Friday, May 17, 2013

"You're fat!" Overheard at a Chinese Primary School

With five months down as an English teacher in China, I have heard so many things that have left me shaking my head and/or laughing out out.  Today, I was sitting at my desk in the office and I happened to glance over at a dialogue on a Chinese grade three English teacher's computer.  After noticing this, I decided that this post was necessary:

A: Who's that boy?
B: Which boy?
A: That fat boy.
B: He's the new boy. His name is Billy.
A: Look at him!

This obviously wouldn't work in the United States or probably anywhere that isn't China.  With a western mindset I read it as, "Hey, look at that fat kid. I heard he is new. Let's stare at Billy!"

This isn't the teacher's intention as she is clearly just trying to get the kids to be able to describe people. This also isn't the first time I encountered a Chinese person calling someone fat without somehow being offensive.  Once I was teaching a lesson about hobbies where the students were required to write a short paper about what they like doing.  I was pacing the classroom and looking over everyone's shoulder, just like I (and you) hated when I was younger and in elementary school, when a I asked a boy what his hobby is because his paper was blank.  He answered something like, "My hobby is playing footba-"  when the girl next to him cut him off and said, "No, his hobby is eating....because he is FAT!" The boy didn't get upset for some reason and I tried to kind of ignore it until she made sure that I heard her by saying it again and encouraging the boy to write it down.

Another example is when once I tried telling a teacher that the children in China seem to be in much better shape than most in the United States.  She didn't really believe me, probably because the amount of western advertising that is around in additions to the actors/actresses in the English movies she watches.  Anyway, she said something like "Oh, no...I think some of the boys have very big stomachs in my class.  They are fat." BOOM! They always have to throw the bomb in at the end!
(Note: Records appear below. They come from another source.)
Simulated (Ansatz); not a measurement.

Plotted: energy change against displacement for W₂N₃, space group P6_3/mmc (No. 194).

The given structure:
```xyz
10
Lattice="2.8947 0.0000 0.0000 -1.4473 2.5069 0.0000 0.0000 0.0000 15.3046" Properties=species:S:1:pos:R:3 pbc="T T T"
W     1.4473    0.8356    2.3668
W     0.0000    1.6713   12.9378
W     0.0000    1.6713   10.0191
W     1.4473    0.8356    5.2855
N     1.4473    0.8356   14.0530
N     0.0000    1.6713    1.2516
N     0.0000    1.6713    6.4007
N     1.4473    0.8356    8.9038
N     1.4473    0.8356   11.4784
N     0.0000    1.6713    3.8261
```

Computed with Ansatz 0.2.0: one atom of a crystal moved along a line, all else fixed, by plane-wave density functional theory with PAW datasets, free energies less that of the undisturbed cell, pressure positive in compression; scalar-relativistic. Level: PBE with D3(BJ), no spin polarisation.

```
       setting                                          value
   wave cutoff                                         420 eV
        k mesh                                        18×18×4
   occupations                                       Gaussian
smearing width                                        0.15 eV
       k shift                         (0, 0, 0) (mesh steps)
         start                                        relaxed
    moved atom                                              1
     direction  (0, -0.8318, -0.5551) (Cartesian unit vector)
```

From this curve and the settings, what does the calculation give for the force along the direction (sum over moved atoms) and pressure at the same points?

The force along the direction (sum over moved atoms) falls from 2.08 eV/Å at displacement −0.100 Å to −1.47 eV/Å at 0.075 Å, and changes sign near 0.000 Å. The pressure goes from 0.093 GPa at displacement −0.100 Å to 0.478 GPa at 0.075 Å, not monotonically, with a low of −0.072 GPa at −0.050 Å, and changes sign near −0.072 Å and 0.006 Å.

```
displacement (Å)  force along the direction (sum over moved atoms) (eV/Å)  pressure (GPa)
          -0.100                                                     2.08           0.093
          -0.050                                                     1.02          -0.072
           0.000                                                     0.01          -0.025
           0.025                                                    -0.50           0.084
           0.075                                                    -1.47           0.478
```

The forth example of the Chinese accidentally using really direct statements was  without the word "fat" in the sentence.  It happened when I just tested a class and one boy did really poorly.  Since I was new at the time and didn't know the students' abilities, I wanted to make sure his English was really that bad and wanted to ask in case he just needed another try.  After asking, the teacher, who assists me in the classroom, nicely informed me that, "he is stupid."  I tried really hard not to laugh but this time I couldn't hold it in and had to tell her what she actually was saying to me.  She too had a laugh and we bring it up from time to time.

Lastly, and just the other day, I was laughing with this teachers who has two completely different classes,  one is really quiet and shy, while the other is really crazy and participates a bit too much sometimes.  After saying this she goes (about the crazy class), "They aren't so good at English....They aren't good at music, P.E., art, math, or really any class."  She did later go on to say that some of the students in the class are some of the top students in the school but when she talked about the class as a whole it was pretty funny and a little bit sad.

They mostly say these things because "by the book English" sometimes doesn't work out so well when you are having a conversation with a native speaker.  This is where Michelle and I come in to make sure they don't get fired for calling an English speaking person fat or stupid unless they actually mean it.

Update 05/19/2013:

While looking at some pictures of Michelle and I, our Chinese friend looked at a picture from last year and says, "You were fat!"